Sep 042013
 

Fusion power has been about 10 years away for the last 50 years or so. Still, experts in the field have from time to time gone ahead and designed operational reactors based on then-current assumptions. One such design study was done in 1972 by staff at the Oak Ridge National Lab, reported on in early 1973. This was a 1000 megawatt commercial fusion powerplant based on the Tokamak torus-type reactor. The work was sponsored by the US Atomic Energy Commission.

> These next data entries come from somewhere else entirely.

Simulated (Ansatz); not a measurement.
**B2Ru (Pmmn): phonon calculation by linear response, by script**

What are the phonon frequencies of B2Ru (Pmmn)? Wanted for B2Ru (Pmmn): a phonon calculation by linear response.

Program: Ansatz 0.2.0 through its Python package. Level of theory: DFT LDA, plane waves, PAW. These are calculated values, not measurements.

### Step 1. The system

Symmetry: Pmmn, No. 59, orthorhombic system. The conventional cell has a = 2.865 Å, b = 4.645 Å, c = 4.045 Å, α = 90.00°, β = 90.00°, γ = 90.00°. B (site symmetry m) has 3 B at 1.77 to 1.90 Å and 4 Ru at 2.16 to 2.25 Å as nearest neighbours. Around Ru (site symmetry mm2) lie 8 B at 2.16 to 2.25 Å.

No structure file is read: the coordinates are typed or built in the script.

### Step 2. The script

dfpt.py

A 30,000 gauss superconducting toroidal electromagnet would serve as the deuterium and tritium containment and compression field, driving up pressure and temperature to fusion levels. Neutrons spit out by the reaction would be absorbed by a thick blanket of liquid lithium; absorption of the neutrons would cause the lithium to fission and create tritium at a rate higher than tritium is consumed in fusion, thus making the system self sustaining as far as tritium. While a reactor like this, if made workable, would not have the sort of safety issues associated with fission reactors (see: Chernobyl, Fukushima), there would still be the potential issue of many tons of molten lithium. At the best of time lithium and the oxygen in air do not get along well; melt the lithium and expose it to oxygen – say, via a split weld or a broken pipe – and you’d have one spectacular magnesium-like fire that would probably reduce the entire plant (including the concrete structure) to smoldering ash.

Needless to say, no commercial powerplant like this has been built. One like it is… at least 10 years away.